Facebook is banning white nationalist and separatist content from Facebook and Instagram. The ban comes less than two weeks after a white supremacist used the platform to show images of killings in New Zealand.
Facebook on Wednesday announced it was extending its ban on hate speech to include content related to white nationalism and separatism on both its Facebook and Instagram platforms. It will be enforced as of next week.
Facebook said in a statement "white nationalism and separatism cannot be meaningfully separated from white supremacy and organized hate groups."
While Facebook said it has been working on the change for three months, it comes less than two weeks after shootings at two New Zealand mosques, which killed 50 people. The white supremacist accused was able to broadcast the massacre live on Facebook.
New Zealand Prime Minister Jacinda Ardern welcomed Facebook's new policy.

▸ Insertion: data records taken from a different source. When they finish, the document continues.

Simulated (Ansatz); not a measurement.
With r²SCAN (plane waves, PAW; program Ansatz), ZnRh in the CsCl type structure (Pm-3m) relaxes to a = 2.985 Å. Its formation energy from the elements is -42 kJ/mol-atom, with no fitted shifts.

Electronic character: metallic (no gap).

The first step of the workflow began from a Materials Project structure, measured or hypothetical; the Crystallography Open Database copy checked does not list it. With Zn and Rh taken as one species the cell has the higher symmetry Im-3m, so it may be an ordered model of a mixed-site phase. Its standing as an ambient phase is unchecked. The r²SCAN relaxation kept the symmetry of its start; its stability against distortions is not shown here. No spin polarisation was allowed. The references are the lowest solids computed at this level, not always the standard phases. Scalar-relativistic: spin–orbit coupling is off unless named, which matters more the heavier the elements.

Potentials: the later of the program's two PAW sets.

"Arguably these categories should always fall within the community guidelines of hate speech, but nevertheless it's positive the clarification has now been made in the wake of the attack in Christchurch," she said at a press conference.
The social media giant has already banned white supremacist content but had hesitated to extend that ban to include white nationalism because it linked the term with broader concepts of nationalism and separatism, such as American pride or Basque separatism, which are still allowed.
Read more: The politics of deleting online hate speech
The platforms would no longer allow "praise, support and representation of white nationalism and separatism on Facebook and Instagram."
Redirection to 'Life after Hate'
Facebook held "conversations with members of civil society and academics who are experts in race relations."
"It's clear that these concepts are deeply linked to organized hate groups and have no place on our services," the company said.
Under the new restrictions, people who search for terms associated with white supremacy will be directed to a group called Life After Hate, which was founded by former extremists who want to help people move away from the violent far-right.
Critics have "raised these issues to the highest levels at Facebook [and held] a number of working meetings with their staff as we've tried to get them to the right place," said Kristen Clarke, president and executive director of the Lawyers' Committee for Civil Rights Under Law, a legal advocacy group based in Washington, DC.
"This is long overdue as the country continues to deal with the grip of hate and the increase in violent white supremacy," she said. "We need the tech sector to do its part to combat these efforts."